Another key policy tool is the establishment of the new regeneration and development agency. We recognise as a Government that there are certain strategic landbanks that are not in the hands of local authorities but in the hands of other State bodies, State agencies or the semi-State sector. We will need an overarching body to work with the local authorities, my Department, the Department of Rural and Community Development and the Minister for Finance to ensure we are using those strategic landbanks in the best interests of our citizens to arrive at some of the strategic outcomes we have for our population to improve its quality of life. Using these two tools, we hope to achieve these national strategic outcomes, in particular around the aspect of compact growth. We also recognise the great vibrancy and the huge importance of rural Ireland and its fabric, our smaller villages and ensuring we have - and we do in this plan - a proper vision for those communities that can be shared across every community in this country.
Members in this House have raised concerns about some elements of the plan. Some of these concerns are legitimate questions but some are perhaps not so legitimate. I will speak to a number of these concerns. The first thing it is important to say is that this is not a naming document. It is a high-level strategy. We have principles in respect of compact growth, tools such as the funds and the agency I mentioned, the protections in putting the national planning framework on a statutory basis and having an independent office of a planning regulator, and the investment in line with the national strategic outcomes.
We should see Project Ireland 2040 as a tool for the three regions we have in our country, for every community, not to dictate from central government but to empower them and guide them in respect of investment, development and regeneration. I have also heard some Members of the Opposition talk about how this plan will place caps on towns and villages. That is not the case. We have in the document targets for each region of the country. They are very ambitious targets and they have never been achieved before. If we can achieve 160,000 to 180,000 new people living in the northern and western region, bringing the population to over 1 million people, it will be a significant success for our country if we can balance our growth between now and 2040 in that way. Every part of this country can grow under Ireland 2040.
Another concern that has been raised has concerned the process that we have undertaken to date. It was never the intention that there would be a final vote on the final document. If that were the intention, the draft legislation would say that. That draft legislation has not changed since I came into the Department or since the Minister, Deputy Coveney, came into the Department. When the planning legislation that is currently going through the Seanad is enacted, the national planning framework will then be on a statutory basis.
It was always expected that the Government would consult on the draft document, would then make changes to the plan based on that consultation period that we had and would not need to go back to the Dáil for a vote on those changes made following the consultation. Again, if that was the intention of the legislation, it would say as much in the legislation, and it does not. We have followed the process faithfully.
There was a motion before both Houses last year, the motion at the Oireachtas joint committee to submit a report, and we reflected on that report as part of the draft consultation and on those concerns raised. We tried to incorporate them into the final document as best we could. When the planning legislation passes in the Seanad, it will put the national planning framework on a statutory basis. If we were to wait for the planning legislation to pass in the Seanad before the Government finalised the national planning framework and the national development plan, it would not have changed in any way the process that we undertook and would not give any greater power to the Oireachtas than those powers that have already been exercised in the process that we followed.

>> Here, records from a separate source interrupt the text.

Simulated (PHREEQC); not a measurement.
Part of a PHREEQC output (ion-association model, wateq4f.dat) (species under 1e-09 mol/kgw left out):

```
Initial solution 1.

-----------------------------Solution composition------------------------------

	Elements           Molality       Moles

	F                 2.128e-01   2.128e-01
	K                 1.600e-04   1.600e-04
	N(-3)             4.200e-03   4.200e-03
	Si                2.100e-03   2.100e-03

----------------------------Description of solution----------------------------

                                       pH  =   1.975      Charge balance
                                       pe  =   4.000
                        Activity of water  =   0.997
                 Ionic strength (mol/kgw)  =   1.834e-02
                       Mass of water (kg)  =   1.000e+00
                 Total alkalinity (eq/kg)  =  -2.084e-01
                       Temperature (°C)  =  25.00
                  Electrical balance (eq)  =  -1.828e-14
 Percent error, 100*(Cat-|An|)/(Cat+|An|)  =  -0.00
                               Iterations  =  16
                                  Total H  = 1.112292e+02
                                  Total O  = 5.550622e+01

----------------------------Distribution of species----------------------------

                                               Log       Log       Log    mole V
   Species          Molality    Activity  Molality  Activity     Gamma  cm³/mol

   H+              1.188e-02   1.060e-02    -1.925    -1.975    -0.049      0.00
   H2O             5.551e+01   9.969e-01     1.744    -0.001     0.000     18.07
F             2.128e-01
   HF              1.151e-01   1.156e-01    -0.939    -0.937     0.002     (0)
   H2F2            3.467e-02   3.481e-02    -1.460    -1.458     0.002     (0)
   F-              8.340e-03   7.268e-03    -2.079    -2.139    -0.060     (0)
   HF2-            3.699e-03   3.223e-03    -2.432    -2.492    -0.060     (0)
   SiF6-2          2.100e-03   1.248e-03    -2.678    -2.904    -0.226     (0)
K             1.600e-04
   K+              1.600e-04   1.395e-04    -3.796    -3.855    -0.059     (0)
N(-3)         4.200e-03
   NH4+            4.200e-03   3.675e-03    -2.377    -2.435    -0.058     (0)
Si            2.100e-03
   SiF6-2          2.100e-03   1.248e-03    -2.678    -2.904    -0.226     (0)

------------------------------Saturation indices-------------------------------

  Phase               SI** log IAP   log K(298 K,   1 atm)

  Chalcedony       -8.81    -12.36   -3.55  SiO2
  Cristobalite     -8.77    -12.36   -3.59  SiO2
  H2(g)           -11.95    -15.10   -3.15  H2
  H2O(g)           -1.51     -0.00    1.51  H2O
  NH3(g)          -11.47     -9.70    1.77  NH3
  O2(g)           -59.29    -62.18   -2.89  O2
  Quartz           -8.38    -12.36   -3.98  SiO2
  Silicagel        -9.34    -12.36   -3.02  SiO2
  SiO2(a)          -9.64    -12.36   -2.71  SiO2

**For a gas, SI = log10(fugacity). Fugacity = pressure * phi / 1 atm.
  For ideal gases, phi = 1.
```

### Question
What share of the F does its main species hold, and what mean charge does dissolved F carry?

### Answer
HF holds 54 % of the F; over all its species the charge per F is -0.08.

However, if the planning legislation were delayed, many of the recommendations of the Mahon tribunal would not be implemented, we would not be able to set up the independent office of the planning regulator, which I am already in the process of trying to do and which I want to do as quickly as possible, and we would not be able to do other important things such as designating data centres as national strategic infrastructure.
I very much welcome the housing commitments in the national development plan beyond those in Rebuilding Ireland. In 2021, under Rebuilding Ireland, we will bring approximately 12,000 new homes into the social housing stock. This ambition is maintained for every year of the national development plan to 2027. This means that roughly one third of all houses produced in the State from 2021 onwards will be social housing homes brought into that social housing stock by the State for citizens who need our help the most. I also welcome the commitment on water in the national development plan. More than €5 billion in additional funding is now being provided to Irish Water and to our strategic water ambitions beyond that which is already committed in the existing plan for Irish Water to 2021. Project Ireland 2040 is a very ambitious plan for our country. This is a great opportunity for us as a Government but also as an Oireachtas to put in place a strategic plan for every citizen in every community in our country.